Albert Park, chief economist of the Asian Development Bank, made the remarks at a media conference on Wednesday, when addressing an inquiry from China Daily for his comments over the China-US dispute over the so-called overcapacity issue in China.

He said that the World Trade Organization (WTO) addresses non-competitive practices with anti-dumping and countervailing duties. It imposes anti-dumping duties when it believes some countries are unfairly dumping goods in export markets. The usual standard is that the export price is lower than the domestic price, or the export price is well below the production cost of a good.

Yet, he pointed out "we don't have a lot of strong evidence about whether that would apply to China".

When a country subsidizes its producers to export, countervailing duties are adopted to offset those subsidies. "Again, I think it's a bit hard to see the evidence base for all of the kind of concerns about Chinese exports in terms of overcapacity," Park said.

"We'll have to wait and see. Those arguments probably need to be adjudicated in the WTO or other formal context because they depend on many specifics about what's happening in the sector."

He also warned a trade war between the world's two largest economies is bad for the world, considering the negative spillovers.

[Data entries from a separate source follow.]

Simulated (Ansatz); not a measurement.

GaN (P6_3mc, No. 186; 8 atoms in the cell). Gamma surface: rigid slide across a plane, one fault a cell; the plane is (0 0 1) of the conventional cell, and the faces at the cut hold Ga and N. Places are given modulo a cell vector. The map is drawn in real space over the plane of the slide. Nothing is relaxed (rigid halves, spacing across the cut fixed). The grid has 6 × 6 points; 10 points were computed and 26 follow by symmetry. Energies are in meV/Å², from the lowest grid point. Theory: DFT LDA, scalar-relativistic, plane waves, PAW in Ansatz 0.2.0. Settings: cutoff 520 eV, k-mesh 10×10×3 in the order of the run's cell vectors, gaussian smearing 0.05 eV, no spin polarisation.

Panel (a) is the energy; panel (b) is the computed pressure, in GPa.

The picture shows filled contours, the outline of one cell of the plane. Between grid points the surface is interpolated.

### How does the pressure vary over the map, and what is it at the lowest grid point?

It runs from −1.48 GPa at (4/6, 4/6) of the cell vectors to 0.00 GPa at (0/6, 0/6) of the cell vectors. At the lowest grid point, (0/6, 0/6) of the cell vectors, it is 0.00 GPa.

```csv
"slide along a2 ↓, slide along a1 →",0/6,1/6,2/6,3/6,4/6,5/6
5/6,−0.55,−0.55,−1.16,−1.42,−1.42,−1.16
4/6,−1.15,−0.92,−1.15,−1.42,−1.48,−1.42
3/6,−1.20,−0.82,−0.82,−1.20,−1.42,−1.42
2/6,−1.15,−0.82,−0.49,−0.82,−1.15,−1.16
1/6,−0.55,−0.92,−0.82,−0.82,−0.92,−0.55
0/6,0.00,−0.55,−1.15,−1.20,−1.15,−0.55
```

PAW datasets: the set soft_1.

"If it is an escalating trade war between the US and China, some countries may have greater export opportunities to either the US or China by replacing the bilateral trade. But I think these aggregate negative effects on global demand would (be) much bigger," he said.

"I think China and the US themselves will actually be able to handle trade sanctions in the sense that they both are large companies with many trading partners. And that's already been shown in China's response to the initial trade war initiated by Trump.

"My main concern is that other countries will be asked to somehow pick sides and usually it's those countries that would be hurt the most by a reduction in global trade."